Re: [PATCH v3 2/5] zswap: make shrinking memcg-aware
From: Yosry Ahmed
Date: Wed Oct 18 2023 - 19:21:49 EST
On Tue, Oct 17, 2023 at 4:21 PM Nhat Pham <nphamcs@xxxxxxxxx> wrote:
>
> From: Domenico Cerasuolo <cerasuolodomenico@xxxxxxxxx>
>
> Currently, we only have a single global LRU for zswap. This makes it
> impossible to perform worload-specific shrinking - an memcg cannot
> determine which pages in the pool it owns, and often ends up writing
> pages from other memcgs. This issue has been previously observed in
> practice and mitigated by simply disabling memcg-initiated shrinking:
>
> https://lore.kernel.org/all/20230530232435.3097106-1-nphamcs@xxxxxxxxx/T/#u
>
> This patch fully resolves the issue by replacing the global zswap LRU
> with memcg- and NUMA-specific LRUs, and modify the reclaim logic:
>
> a) When a store attempt hits an memcg limit, it now triggers a
> synchronous reclaim attempt that, if successful, allows the new
> hotter page to be accepted by zswap.
> b) If the store attempt instead hits the global zswap limit, it will
> trigger an asynchronous reclaim attempt, in which an memcg is
> selected for reclaim in a round-robin-like fashion.
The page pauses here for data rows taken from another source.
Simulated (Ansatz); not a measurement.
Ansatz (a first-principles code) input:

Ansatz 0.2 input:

Could you explain the rationale behind the difference in behavior here
between the global limit and the memcg limit?
>
> Signed-off-by: Domenico Cerasuolo <cerasuolodomenico@xxxxxxxxx>
> Co-developed-by: Nhat Pham <nphamcs@xxxxxxxxx>
> Signed-off-by: Nhat Pham <nphamcs@xxxxxxxxx>
> ---
> include/linux/memcontrol.h | 5 ++
> mm/swap.h | 3 +-
> mm/swap_state.c | 17 +++-
> mm/zswap.c | 179 ++++++++++++++++++++++++++-----------
> 4 files changed, 147 insertions(+), 57 deletions(-)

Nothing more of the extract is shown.